RE: fbdev deferred I/O broken in some scenarios

Michael Kelley <mhklinux@xxxxxxxxxxx> · Wed, 19 Mar 2025 20:38:02 +0000

From: Thomas Zimmermann <tzimmermann@xxxxxxx> Sent: Tuesday, March 18, 2025 1:26 AM
> 
> Am 18.03.25 um 03:05 schrieb Michael Kelley:
> > I've been trying to get mmap() working with the hyperv_fb.c fbdev driver, which
> > is for Linux guests running on Microsoft's Hyper-V hypervisor. The hyperv_fb driver
> > uses fbdev deferred I/O for performance reasons. But it looks to me like fbdev
> > deferred I/O is fundamentally broken when the underlying framebuffer memory
> > is allocated from kernel memory (alloc_pages or dma_alloc_coherent).
> >
> > The hyperv_fb.c driver may allocate the framebuffer memory in several ways,
> > depending on the size of the framebuffer specified by the Hyper-V host and the VM
> > "Generation".  For a Generation 2 VM, the framebuffer memory is allocated by the
> > Hyper-V host and is assigned to guest MMIO space. The hyperv_fb driver does a
> > vmalloc() allocation for deferred I/O to work against. This combination handles mmap()
> > of /dev/fb<n> correctly and the performance benefits of deferred I/O are substantial.
> >
> > But for a Generation 1 VM, the hyperv_fb driver allocates the framebuffer memory in
> > contiguous guest physical memory using alloc_pages() or dma_alloc_coherent(), and
> > informs the Hyper-V host of the location. In this case, mmap() with deferred I/O does
> > not work. The mmap() succeeds, and user space updates to the mmap'ed memory are
> > correctly reflected to the framebuffer. But when the user space program does munmap()
> > or terminates, the Linux kernel free lists become scrambled and the kernel eventually
> > panics. The problem is that when munmap() is done, the PTEs in the VMA are cleaned
> > up, and the corresponding struct page refcounts are decremented. If the refcount goes
> > to zero (which it typically will), the page is immediately freed. In this way, some or all
> > of the framebuffer memory gets erroneously freed. From what I see, the VMA should
> > be marked VM_PFNMAP when allocated memory kernel is being used as the
> > framebuffer with deferred I/O, but that's not happening. The handling of deferred I/O
> > page faults would also need updating to make this work.
> 
> I cannot help much with HyperV, but there's a get_page callback in
> struct fb_deferred_io. [1] It'll allow you to provide a custom page on
> each page fault. We use it in DRM to mmap SHMEM-backed pages. [2] Maybe
> this helps with hyperv_fb as well.
> 

Thanks for your input. See also my reply to Helge.

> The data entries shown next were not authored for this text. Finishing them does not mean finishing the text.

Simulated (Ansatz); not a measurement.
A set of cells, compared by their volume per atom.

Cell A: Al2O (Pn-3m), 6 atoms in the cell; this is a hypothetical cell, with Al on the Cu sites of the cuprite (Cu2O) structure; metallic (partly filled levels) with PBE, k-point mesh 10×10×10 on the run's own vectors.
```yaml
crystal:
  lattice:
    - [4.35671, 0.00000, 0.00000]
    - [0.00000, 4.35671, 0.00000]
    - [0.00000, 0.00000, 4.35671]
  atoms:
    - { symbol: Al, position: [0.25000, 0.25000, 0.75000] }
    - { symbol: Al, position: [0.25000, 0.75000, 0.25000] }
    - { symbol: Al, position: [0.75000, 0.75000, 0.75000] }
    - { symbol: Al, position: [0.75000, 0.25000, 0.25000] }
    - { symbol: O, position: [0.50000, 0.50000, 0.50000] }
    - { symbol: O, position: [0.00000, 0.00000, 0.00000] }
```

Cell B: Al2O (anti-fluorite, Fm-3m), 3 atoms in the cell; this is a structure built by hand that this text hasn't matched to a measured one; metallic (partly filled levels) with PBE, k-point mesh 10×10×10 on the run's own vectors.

Unfortunately, using a custom get_page() callback doesn't help. In the problematic
case, the standard deferred I/O get_page() function works correctly for getting the
struct page.  My current thinking is that the problem is in fb_deferred_io_mmap()
where the vma needs to have the VM_PFNMAP flag set when the framebuffer
memory is a direct kernel allocation and not through vmalloc(). And there may be
some implications on the mkwrite function as well, but I'll need to sort that out
once I start coding.

For the DRM code using SHMEM-backed pages, do you know where the shared
memory comes from? Is that ultimately a kernel vmalloc() allocation?

Michael